Katie used to think that having a baby meant giving up your social life. Sophie has since changed her mind.
(From left) Erin, Quinn, Sophie (in the coat!) and Katie, on the beach. Vancouver Island, February 2012.
Over the past year, I’ve heard the following comment (or a variation of) at least a dozen times: “We want to have kids, but we’re not willing to give up our social lives yet. And we really like to travel.
Travelling with a baby seems too hard.” I’d probably even said something similar myself, before that second line showed up on the stick almost two years ago now.
But over the course of the nine months as Soph grew in my belly, something happened. It started on my trip to Ireland, I think, when I was 18 weeks pregnant. I lived in the Emerald Isle in 2004, to study Anglo-Irish literature at a university just outside of Dublin, and returned in 2011 for a good friend’s wedding. It was there — in a magical land so very close to my heart — that I felt Soph move for the first time. And I remember thinking, “I want to show you this place, baby. I want you to see the place that makes your mama feel whole.” At first I calculated how long it would have to be until I could reasonably put this little person on an airplane. But then I realized that there aren’t any rules when it comes to showing your children the world. Whether she remembers or not, any family trip is special — and it’s a memory for her dad and me.
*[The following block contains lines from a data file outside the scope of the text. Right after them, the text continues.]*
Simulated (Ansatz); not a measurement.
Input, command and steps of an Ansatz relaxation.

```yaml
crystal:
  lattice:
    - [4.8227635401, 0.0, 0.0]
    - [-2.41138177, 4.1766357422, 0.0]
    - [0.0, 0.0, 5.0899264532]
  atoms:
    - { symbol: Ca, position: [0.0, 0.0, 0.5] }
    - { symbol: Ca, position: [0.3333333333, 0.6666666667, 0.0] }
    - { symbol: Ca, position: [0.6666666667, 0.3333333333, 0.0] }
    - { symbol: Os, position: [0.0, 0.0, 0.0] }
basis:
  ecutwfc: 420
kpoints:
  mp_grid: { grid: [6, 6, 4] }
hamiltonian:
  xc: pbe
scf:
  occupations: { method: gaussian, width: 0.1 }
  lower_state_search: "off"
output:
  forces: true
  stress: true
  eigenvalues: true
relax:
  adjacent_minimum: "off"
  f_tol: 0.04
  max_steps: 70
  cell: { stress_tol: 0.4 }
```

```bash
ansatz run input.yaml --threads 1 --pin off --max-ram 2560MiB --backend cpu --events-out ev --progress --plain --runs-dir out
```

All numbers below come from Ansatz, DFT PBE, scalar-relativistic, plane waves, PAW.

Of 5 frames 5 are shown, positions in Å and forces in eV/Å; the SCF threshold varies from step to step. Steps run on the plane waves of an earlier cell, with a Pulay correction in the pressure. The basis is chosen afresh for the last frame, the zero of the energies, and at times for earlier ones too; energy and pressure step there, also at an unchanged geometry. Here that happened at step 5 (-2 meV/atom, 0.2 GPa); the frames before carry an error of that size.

This thinking prompted Soph’s first trip — to visit our best friends, Scott and Erin, on Vancouver Island last February. We snuggled a three-month-old Sophie into the Moby wrap for both flights, back and forth across the country. Now we’re planning a trip to California, to meet our West Coast besties again, and while the logistics change now that she can’t just travel strapped to the front of me, I know we’ll make it work.
The same goes for adventures not so far from home. We take Soph to restaurants, to museums and to art galleries. We took her to the cottage this summer, and we’ve made three trips to Elliot Lake to visit Blaine’s grandparents in the past year. There have certainly been rough moments — like when she cried for the entire eight hours it took us to drive to Elliot Lake the first time — and we leave dinner shrapnel in our wake when we walk away from a restaurant table, but I hope that exposing her to lots of different experiences will help her to acclimatize to new situations more easily. Maybe this is crackpot thinking, and that we just haven’t hit the terrible twos yet, but it makes sense to me. Our friends are great with having Soph along for double dates, and they’ll even endure an earlier dinner, followed by dessert and drinks at our house, so that Soph can go to bed on time; it’s just the way we have to do things now. I’m not saying that things don’t change — of course they do — but I don’t think you have to sacrifice friendships or certain outings because you have a baby in tow.
Maybe my outlook on this will change if we’re blessed with more kids. Maybe carting a toddler and a baby to a restaurant will seem completely insane. But for now, I love watching Sophie munch on pancakes at breakfast or laugh at the dinosaurs at the Royal Ontario Museum. We could stay home, sure. But what fun is that?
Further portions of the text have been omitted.